At Collaboris we are constantly debating the Technical debt issue (http://martinfowler.com/bliki/TechnicalDebt.html). The questions are always the same:
- Shall we release this new bit of functionality quickly to get customer feedback or shall we spend a decent amount of time designing it before we release?
- What if we spend too much time designing something and the customers don’t like it? Have we wasted all that time?
- What if we release something messy with little design but the customers love it (I can hear the sales guys saying “ship it” )?
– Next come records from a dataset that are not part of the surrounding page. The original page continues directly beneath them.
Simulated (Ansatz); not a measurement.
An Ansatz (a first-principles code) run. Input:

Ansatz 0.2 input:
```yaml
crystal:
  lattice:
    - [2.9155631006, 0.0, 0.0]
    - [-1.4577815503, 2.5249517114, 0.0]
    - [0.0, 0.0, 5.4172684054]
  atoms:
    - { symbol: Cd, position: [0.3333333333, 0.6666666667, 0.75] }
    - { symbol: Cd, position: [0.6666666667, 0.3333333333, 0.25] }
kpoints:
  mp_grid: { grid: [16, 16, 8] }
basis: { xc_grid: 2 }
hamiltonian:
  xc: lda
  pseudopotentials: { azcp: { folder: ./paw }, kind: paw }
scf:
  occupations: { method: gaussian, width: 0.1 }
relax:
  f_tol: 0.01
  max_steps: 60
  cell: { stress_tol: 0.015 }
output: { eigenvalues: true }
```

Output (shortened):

- What if we decide to ship that messy new feature because we need the extra quick revenue that it will bring (but you know it was only supposed to be a prototype)? How much is it going to cost to refactor in the future?
Answers are not easy and my feeling is that they lie somewhere between the two extremes.
What are your views on technical debt and how do you address it?
Can’t remember who said it now, but “If you aren’t embarrassed by your first release you left it too long”. (I don’t think it was the guys on the Silicon Valley show either :))
I agree Hugo, it’s a huge point of debate. We are always going to be torn between the needs to keep the bank balance healthy and having a genuine need to produce an application based on an elegant, scalable, secure, flexible architecture.
I’ve complained to many managers about this. Sometimes, you have to use a “bandaid” fix. I get that. If you don’t, you can miss contractual deadlines and kill the whole project then and there. But you can’t spend all of your time holding your code together with thumbtacks and bandages, or your new fancy stuff will never come out.
MVP it is all the way 🙂
Hi Nick. Yep totally agree, the problem is that temporary bandages often become permanent and it’s difficult to convince the people holding the purse strings that they should be spending some money in replacing them with a more permanent solution.
At a certain point, you need to decide “hotfixes only,” and roll any new features into a new release.